Thursday, August 8, 2013
Tony and I went out on our first date since Miri was born, on Monday, to celebrate our anniversary. Prior to her birth, I can't even remember our last date the two of us, so it was well over due.
To surprise me, Tony borrowed my Mom's convertible and we made our way down to Lake Minnetonka, thankfully avoiding most of rush hour, to just enjoy the drive. We had a great meal and eventually found ourselves talking about our ex's and what we would do if anything happened to our children.
Not your average anniversary conversation fodder.
While there are several ex boyfriends/girlfriends in our past, for each of us there is one significant one. Mine is getting married, soon, I think. I guess I don't know when exactly and for some reason has been on my mind lately. Tony's ex expressed to him a concern that if they continued their relationship, they'd end up divorced, just like her parents . . . and has since, found herself divorced, just like her parents. These two relationships occurred at almost the same time in our lives and what we found so shockingly simple and true, was that we can't remember what specifically was good about them. We don't remember what made us good couples at the time, other than just at the base enjoying the other person. We don't remember many conversations, activities or really anything.
There was something entirely refreshing to acknowledge that.
It gave all the more power another simple acknowledgement, that Tony and I do life well together.
So often, I take our relationship for granted. So often.

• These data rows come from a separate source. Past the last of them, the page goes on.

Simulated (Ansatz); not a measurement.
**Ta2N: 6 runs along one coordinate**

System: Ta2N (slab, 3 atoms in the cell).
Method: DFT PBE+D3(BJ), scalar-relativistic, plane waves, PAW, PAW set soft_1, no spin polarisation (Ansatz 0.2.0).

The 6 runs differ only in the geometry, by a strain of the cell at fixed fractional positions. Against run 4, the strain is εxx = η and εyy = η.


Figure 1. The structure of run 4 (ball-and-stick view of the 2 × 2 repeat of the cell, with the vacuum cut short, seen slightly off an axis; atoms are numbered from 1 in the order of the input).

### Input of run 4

I don't love Tony any less when I do, but I absolutely take for granted just how special it is to truly have a committed partner to face all that life has to throw at us. But more than that, what I wrote on Monday, that Tony has never once acted in a way that has made me doubt his love for me.
Yes, we absolutely get in ruts and doing life gets extremely repetitive, but we have each other to do it with and that makes all the difference.